Stewardship Awareness and Water Quality Protection Demonstration Projects
Onondaga County Soil & Water Conservation District
Basin Program Funds:
Based on the 1995 Needs Assessment conducted by the Onondaga County Soil and Water
Conservation District (SWCD) a set of priority needs, concerns, and problems within
the Chittenango basin were identified. Enhancing and expanding educational programs
and demonstration projects were identified as the areas that needed the most attention.
Under a 1995 Great Lakes Basin Program grant, the Onondaga County SWCD conducted
a Needs Assessment consisting of surveys and focus group meetings. The Needs Assessment
focused on three audiences: science teachers, planning board members, and farmers.
This project has been developed out of the necessity to respond to the Needs Assessment
by providing educational programs and materials and implementing demonstration
projects. The goal of this project is to improve and protect the water quality
within the Chittenango basin watershed by providing a two-phase educational program:
stewardship awareness and water quality protection demonstration projects.
Phase I of this program focused on the development and dissemination of educational
materials on watersheds, nonpoint source pollution, agricultural best management
practices (BMPs), and erosion and sediment control techniques to teachers, planning
board members and the farming community. Phase II of this program consisted
of completing a streambank erosion inventory and implementing two demonstration
projects that illustrated and encouraged effective and efficient use of erosion
and sediment control measures.
The key tasks implemented by this grant focused on three audiences:
science teachers, planning boards, and farmers. The SWCD office has become a focal
point for educational materials on watersheds, nonpoint source pollution, BMPs,
and erosion and sedimentation control measures.
Information was disseminated to all three audiences as follows:
The SWCD compiled educational information and material relating to nonpoint
source pollution, soil erosion, water quality, and rural and urban BMPs into
a resource booklet and made it available to science teachers. An educational
watershed model was made available to teachers as well as planning boards and
community groups. The model was demonstrated at the Water Week Fair, and a presentation
on the model was given at a science teacher fair with 75 attending teachers.
Fact sheets and pamphlets on water quality, nonpoint source pollution, soil
erosion and sedimentation were distributed. Copies of the New York State Guidelines
for Urban Erosion and Sediment Control were purchased and provided to local
planning boards. In addition, a workshop on soil erosion control and stormwater
management was held for planning board members.
Through newsletter and other material, information about water quality BMPs
was disseminated to area farmers. As a result of the Great Lakes Basin Program
project, the SWCD was able to secure a New York State Agricultural Nonpoint
Source Abatement & Control Grant of $64,000 to install a manure storage structure
on a high priority farm within the watershed.
The streambank stabilization demonstration project was also completed. First,
project personnel conducted a streambank erosion study and prioritized sites.
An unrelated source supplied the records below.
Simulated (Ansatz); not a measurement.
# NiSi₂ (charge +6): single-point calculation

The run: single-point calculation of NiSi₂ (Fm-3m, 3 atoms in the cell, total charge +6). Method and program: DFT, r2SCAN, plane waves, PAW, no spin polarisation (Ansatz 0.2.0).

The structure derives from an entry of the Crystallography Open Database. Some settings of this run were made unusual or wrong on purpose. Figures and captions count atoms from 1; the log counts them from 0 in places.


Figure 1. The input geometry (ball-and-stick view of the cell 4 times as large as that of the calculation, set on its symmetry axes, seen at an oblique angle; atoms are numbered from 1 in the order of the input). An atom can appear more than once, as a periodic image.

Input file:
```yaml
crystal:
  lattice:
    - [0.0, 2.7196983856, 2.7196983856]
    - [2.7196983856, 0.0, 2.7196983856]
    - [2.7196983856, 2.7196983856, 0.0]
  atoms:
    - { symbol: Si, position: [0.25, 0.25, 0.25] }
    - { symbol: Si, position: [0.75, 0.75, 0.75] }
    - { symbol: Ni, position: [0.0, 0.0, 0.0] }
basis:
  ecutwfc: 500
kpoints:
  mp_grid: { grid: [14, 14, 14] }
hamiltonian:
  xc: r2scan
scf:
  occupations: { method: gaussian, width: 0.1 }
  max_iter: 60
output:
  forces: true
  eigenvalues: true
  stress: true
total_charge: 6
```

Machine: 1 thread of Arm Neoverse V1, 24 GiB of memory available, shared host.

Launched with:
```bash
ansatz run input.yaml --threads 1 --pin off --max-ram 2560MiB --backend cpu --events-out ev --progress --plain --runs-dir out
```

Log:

A severely eroded site on Butternut Creek in the town of Lafayette, New York
was chosen as a demonstration site. A combination of rock rip-rap and willow
mattressing was installed to stabilize a sharply curved eroded bank. The total
length of the stabilization was 134-feet, and the willows were used to secure
the bank to a height of 20-feet.
Many people were reached through workshops, newsletters and the science teacher
fair. Additionally, the streambank stabilization demonstration site will save
an estimated 9.24 tons of soil annually. This demonstration site will be promoted
through newsletter articles and conservation tours.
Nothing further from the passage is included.